Ivanka Trump faces probe into her 'use of personal email for official business'

Ivanka is said to have sent up to 100 emails about official business from her personal account
AFP/Getty Images

An investigation into Ivanka Trump’s alleged use of her personal email account for government work is set to be launched.

A Congressional committee will review reports that President Donald Trump’s daughter, a top White House aide, violated preservation law.

Use of a personal account for government business potentially violates a law requiring the preservation of all presidential records.

Ivanka Trump, the daughter of President Donald Trump
AP

Mr Trump repeatedly criticised his Democratic rival Hillary Clinton in the 2016 presidential election campaign over her use of personal email and a private server while she was secretary of state.

Elijah Cummings, the top Democrat on the House Oversight Committee, said the panel will investigate White House communications when Democrats take over the House in January.

"We plan to continue our investigation of the presidential records act and federal records act, and we want to know if Ivanka complied with the law," his office said in a statement.

The current House Oversight committee chairman, Republican Trey Gowdy, also asked the White House for information related to Ivanka Trump's use of private email in a letter on Tuesday.

Republican Senator Ron Johnson, chairman of the Senate's Homeland Security committee, asked for a briefing on the topic.

The White House did not respond to a request for comment, but Mr Trump said his daughter's use of her personal email account was different from Clinton's.

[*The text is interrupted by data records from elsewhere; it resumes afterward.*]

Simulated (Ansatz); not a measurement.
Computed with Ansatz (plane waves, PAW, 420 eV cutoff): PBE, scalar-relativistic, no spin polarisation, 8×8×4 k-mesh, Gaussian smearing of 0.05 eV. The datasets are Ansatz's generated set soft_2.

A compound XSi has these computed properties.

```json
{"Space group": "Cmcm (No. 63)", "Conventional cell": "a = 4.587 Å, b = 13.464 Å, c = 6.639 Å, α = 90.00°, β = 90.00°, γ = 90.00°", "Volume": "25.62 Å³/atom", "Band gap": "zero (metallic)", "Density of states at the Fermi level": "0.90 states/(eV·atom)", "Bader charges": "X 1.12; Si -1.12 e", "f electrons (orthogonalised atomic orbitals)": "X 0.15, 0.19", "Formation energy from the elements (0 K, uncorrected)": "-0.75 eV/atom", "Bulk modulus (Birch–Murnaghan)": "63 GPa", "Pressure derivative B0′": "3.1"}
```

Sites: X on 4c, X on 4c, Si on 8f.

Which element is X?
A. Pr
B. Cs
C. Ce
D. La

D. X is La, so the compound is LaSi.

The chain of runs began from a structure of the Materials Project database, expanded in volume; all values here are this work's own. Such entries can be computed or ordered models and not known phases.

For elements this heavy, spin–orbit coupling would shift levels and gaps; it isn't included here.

"For a little period of time, Ivanka did some emails. They weren't classified like Hillary Clinton. They weren't deleted like Hillary Clinton... She wasn't doing anything to hide her emails," Mr Trump told reporters.

His daughter did not have a private server as Mrs Clinton did, Mr Trump said.

Peter Mirijanian, a spokesman for Ivanka Trump's ethics lawyer, Abbe Lowell, told the Washington Post the emails occurred before she was aware of government record-keeping regulations.

Since then, she has turned over all her government-related emails to be stored with other White House records, the Post reported.